Fadell also argued that Apple should provide “scales” so that users can better understand their “digital weight”. This “scale” could be a calendar with an itemized list of a user’s activity or something similar to a health app that tracks behaviors like step count and sleep. He also suggested that Apple allow users to “set their device to a ‘listen-only’ or ‘read-only’ mode, without having to crawl through a settings menu, so that you can enjoy reading an e-book without a constant buzz of notifications.” Fadell insisted Apple will be able to maintain and grow their customer base if they are able to alleviate some of the issues surrounding digital addiction.
Apple is reportedly working on something to help reduce the number of hours users spend on their devices. Their annual software update this autumn may provide parents a “Digital Health” tool to track their children’s screen time. They may also include an updated “Do Not Disturb” feature that will help users ignore certain phone calls or silence notifications.

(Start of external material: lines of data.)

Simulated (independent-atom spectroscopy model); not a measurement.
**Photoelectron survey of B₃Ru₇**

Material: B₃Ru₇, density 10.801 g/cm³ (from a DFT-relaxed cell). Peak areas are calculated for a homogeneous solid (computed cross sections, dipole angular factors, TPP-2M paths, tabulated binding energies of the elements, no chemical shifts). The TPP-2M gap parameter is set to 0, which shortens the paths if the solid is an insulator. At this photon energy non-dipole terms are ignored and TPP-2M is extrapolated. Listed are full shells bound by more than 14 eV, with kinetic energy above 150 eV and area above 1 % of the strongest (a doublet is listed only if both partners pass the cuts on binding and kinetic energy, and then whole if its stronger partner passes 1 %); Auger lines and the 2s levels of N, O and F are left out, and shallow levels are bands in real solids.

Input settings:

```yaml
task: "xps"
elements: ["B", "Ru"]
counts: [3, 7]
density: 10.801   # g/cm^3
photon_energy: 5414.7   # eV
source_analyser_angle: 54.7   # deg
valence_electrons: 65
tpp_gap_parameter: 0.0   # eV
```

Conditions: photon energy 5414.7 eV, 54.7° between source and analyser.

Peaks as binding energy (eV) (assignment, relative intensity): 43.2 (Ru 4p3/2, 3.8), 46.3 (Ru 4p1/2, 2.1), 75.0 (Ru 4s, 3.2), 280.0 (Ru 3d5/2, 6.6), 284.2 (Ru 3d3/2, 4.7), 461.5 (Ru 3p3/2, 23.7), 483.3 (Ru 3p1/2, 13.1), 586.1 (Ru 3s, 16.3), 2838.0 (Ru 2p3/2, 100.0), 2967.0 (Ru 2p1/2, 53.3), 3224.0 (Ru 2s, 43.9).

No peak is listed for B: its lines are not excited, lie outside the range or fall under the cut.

Fadell’s op-ed digs up a number of questions surrounding device use and addiction. First, what does it mean to have a “healthy” digital lifestyle. A recent study by Flurry, a mobile analytics and advertising company, concluded that Americans spend an average of five hours a day on their smart devices. Is this a “healthy” number? Second, how do we differentiate between time spent on devices for work and leisure? Third, most devices will allow you to look up the time and data you have spent on your device in your settings. Do we need something more obvious, easier to read, or pervasive to encourage us to spend less time on our devices? Last, is it the responsibility of a company or government institution to define and enforce a “healthy” digital lifestyle? Do we need tools and guidance? These are not easy questions to answer, but they are certainly worth considering in light of Fadell’s recent op-ed and concern over smartphone addiction.